Standard FRPD terms and conditions of sale.

If the services as set out on the face of this invoice are not already the subject of a written agreement, then the invoiced services are subject to the contractual conditions set out hereunder (hereinafter collectively known as the terms of the "Agreement"):

Terms of Payment: Terms of payment are net 30 days from the date of the invoice. Interest at a rate of 1.5% per month (18% per annum) will be charged on all overdue payments.

Taxes: The amount of any sales, excise or other taxes, if any, applicable to the services/products covered by this invoice, shall be added to the purchase price and shall be paid by the Buyer unless the Buyer provides Fraser River Pile & Dredge (GP) Inc. (FRPD) with an exemption certificate acceptable to the taxing authorities.

Governing Law and Language: The laws of the Province of British Columbia shall apply to govern the validity, interpretation, and enforcement of this Agreement, and any proceeding taken by FRPD in respect thereof may be taken in the courts of the Province of British Columbia and the Customer agrees to attorn thereto. The language of this Agreement shall be in English only.

Successors and Assigns: This Agreement will be binding upon the parties and their successors and assigns. The Buyer will not have the right to assign this Agreement without the prior written consent of FRPD, and such consent will not be unreasonably withheld.

Modifications: This Agreement constitutes the entire agreement between the parties concerning its subject matter. No provision of any purchase order of the Buyer will alter or add to the terms of the Agreement, and any such provisions will be void. No modification of this Agreement will be binding unless it is in writing and signed by an authorized representative of each party.
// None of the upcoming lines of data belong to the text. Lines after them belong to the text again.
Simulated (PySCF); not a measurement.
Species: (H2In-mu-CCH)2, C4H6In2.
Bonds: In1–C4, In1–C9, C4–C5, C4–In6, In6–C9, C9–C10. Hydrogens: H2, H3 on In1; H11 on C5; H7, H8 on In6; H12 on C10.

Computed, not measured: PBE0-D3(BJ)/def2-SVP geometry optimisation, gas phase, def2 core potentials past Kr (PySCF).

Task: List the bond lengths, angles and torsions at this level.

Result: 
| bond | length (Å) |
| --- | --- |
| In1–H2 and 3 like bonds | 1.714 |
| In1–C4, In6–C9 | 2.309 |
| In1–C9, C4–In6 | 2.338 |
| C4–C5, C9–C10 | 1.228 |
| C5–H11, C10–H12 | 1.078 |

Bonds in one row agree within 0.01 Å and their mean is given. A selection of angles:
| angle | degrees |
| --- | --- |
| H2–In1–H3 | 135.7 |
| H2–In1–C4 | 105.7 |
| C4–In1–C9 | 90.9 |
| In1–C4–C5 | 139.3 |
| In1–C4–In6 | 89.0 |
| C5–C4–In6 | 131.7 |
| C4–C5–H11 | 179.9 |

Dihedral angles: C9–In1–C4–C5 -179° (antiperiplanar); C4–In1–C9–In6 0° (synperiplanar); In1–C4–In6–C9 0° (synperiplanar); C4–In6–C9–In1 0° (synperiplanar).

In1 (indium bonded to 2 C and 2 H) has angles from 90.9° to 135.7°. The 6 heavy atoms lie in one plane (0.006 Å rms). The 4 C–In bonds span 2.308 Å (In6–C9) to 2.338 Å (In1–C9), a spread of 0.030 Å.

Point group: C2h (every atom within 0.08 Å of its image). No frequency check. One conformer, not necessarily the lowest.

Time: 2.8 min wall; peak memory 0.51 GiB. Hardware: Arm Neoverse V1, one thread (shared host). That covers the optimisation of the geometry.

Waiver: The waiver by either party of any of its rights under this Agreement will not be construed as constituting a precedent.

General Dispositions: Should any provision of this Agreement become invalid or unenforceable, it shall be considered severed from this Agreement and shall not affect the validity of the remainder of the Agreement.

Notices: Any notice given pursuant to this Agreement shall be given in writing to the parties at the address set forth on the invoice.

Mediation Clause: If a dispute arises out of or relates to this Agreement, or the breach thereof, and the dispute cannot be settled by negotiations between the parties, the parties agree first to try in good faith to settle the dispute by mediation administered by the British Columbia Arbitration and Mediation Institute under its mediation rules before resorting to arbitration, litigation, or some other dispute resolution procedure.

Arbitration: All disputes seeking arbitration as a route to resolution, shall be considered binding in accordance with the arbitration rules of the British Columbia Arbitration and Mediation Institute. The appointing authority shall be the British Columbia Arbitration and Mediation Institute. The case shall be administered by the British Columbia Arbitration and Mediation Institute in accordance with its arbitration rules. The place of arbitration shall be Vancouver, or, if agreed to between the parties, any other location in the province of British Columbia. Insurance: The Buyer is responsible for providing any project specific insurance. Intellectual Property: FRPD work procedures and processes shall remain the property of FRPD.

Warranty: No warranties or conditions, express or implied, written or oral, statutory or otherwise are implied. Any and all conditions and warranties implied by law or the Sale of Goods Act or any similar statutes of any Province are hereby expressly waived.

Changes in Buyer's Financial Condition: FRPD reserves the right by written notice to cancel any order or to require full or partial payment or adequate assurance of performance from the Buyer without liability to FRPD in the event of (i) the insolvency of the Buyer, (ii) the filing of a voluntary petition in bankruptcy by the Buyer, (iii) the appointment of a receiver or trustee for the Buyer, or (iv) the execution by the Buyer of an assignment for the benefit of creditors. FRPD reserves the right to suspend its performance until such payment or adequate assurance of performance has been received. In this regard, it is understood that FRPD is not relinquishing its right to be paid for work completed. FRPD also reserves the right to cancel the Buyer's credit at any time for any reason.

Changes or Cancellation: FRPD may accept the Buyer's request to change the specifications or processing of the goods, but shall reserve the right to charge the Buyer for all costs and services necessary for such changes. Orders for goods may not be cancelled and materials may not be returned by the Buyer except with the written consent of FRPD. Any changes shall be documented by way of a "change order" signed by both parties.

Delays or Force Majeure: FRPD will not be in default under this Agreement if its performance is prevented or materially hindered by events or causes beyond its reasonable control, provided that it gives the Buyer prompt notice thereof and uses all commercially reasonable efforts to avoid, terminate, or mitigate the effects of such events or causes. In the event any force majeure occurs, FRPD may, at its option, cancel the Customer's order, in which case FRPD shall be released from all obligations and liability for failure to deliver goods so ordered, or failure to provide services, including, but not limited to, any and all claims on behalf of the Customer for loss of profits or revenue, loss of use of the goods or any associated product, cost of capital, cost of substitute products, facilities or services, downtime costs, or claims of customs of the Buyer for such damage.